Android One, Google's ambitious effort to clean up the mess of devices and vendors cluttering up its mobile platform ecosystem, has been a bit of a letdown. In the year since its launch, we've seen only a handful of devices; none of which were particularly appealing. With nearly identical specifications and pricing, the first batch of Android One devices became sort of a marker for the minimum acceptable spec we should allow a smartphone manufacturer to get away with.
However, there was always the problem of having far more appealing phones in the market for just a small additional amount of money. Those who would benefit most from Android One - first-time users in non-saturated markets - didn't seem to have much access to them. Now, the strategy of promoting only bare-basic entry-level devices has now been modified a bit. The Lava Pixel V1 costs a lot more than its predecessors did and doesn't bill itself as a basic phone. It could be the first of a new wave of devices similarly blessed by Google, but with more mainstream appeal.
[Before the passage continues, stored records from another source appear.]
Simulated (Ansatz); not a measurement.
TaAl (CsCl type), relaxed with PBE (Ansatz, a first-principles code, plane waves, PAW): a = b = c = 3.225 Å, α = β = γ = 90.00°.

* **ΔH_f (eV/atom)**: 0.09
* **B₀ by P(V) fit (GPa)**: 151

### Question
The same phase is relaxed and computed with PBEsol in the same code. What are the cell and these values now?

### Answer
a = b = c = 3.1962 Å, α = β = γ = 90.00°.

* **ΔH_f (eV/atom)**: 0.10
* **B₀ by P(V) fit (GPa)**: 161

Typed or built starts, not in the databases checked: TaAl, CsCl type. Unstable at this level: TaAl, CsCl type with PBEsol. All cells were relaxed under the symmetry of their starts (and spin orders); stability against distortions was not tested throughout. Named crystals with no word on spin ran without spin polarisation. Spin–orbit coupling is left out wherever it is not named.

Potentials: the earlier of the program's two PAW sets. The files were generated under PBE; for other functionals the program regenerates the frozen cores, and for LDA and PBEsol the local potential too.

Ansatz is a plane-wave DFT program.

Low-cost 5.5-inch phones are a huge category today and there is no shortage of models. What makes things interesting is that this particular segment has been the most recent frontier in our ongoing price-and-specifications war. Lenovo's K3 Note (Review | Pictures) and Micromax's Yu Yureka Plus (Review) stand out in particular as recent examples of phones that have not only pushed costs down, but have delivered shockingly good features, specifications and performance. In taking on such competitors, both Lava and Google have their work cut out for them.
Look and feel
The Lava Pixel V1's silver-on-white combination has been done countless times before, but at least this phone doesn't look like dozens of others. The metallic-looking ring around the sides is clearly plastic, but don't look too cheap. Only the rear panel finish looks like it will rub off after the phone has been handled for a long time.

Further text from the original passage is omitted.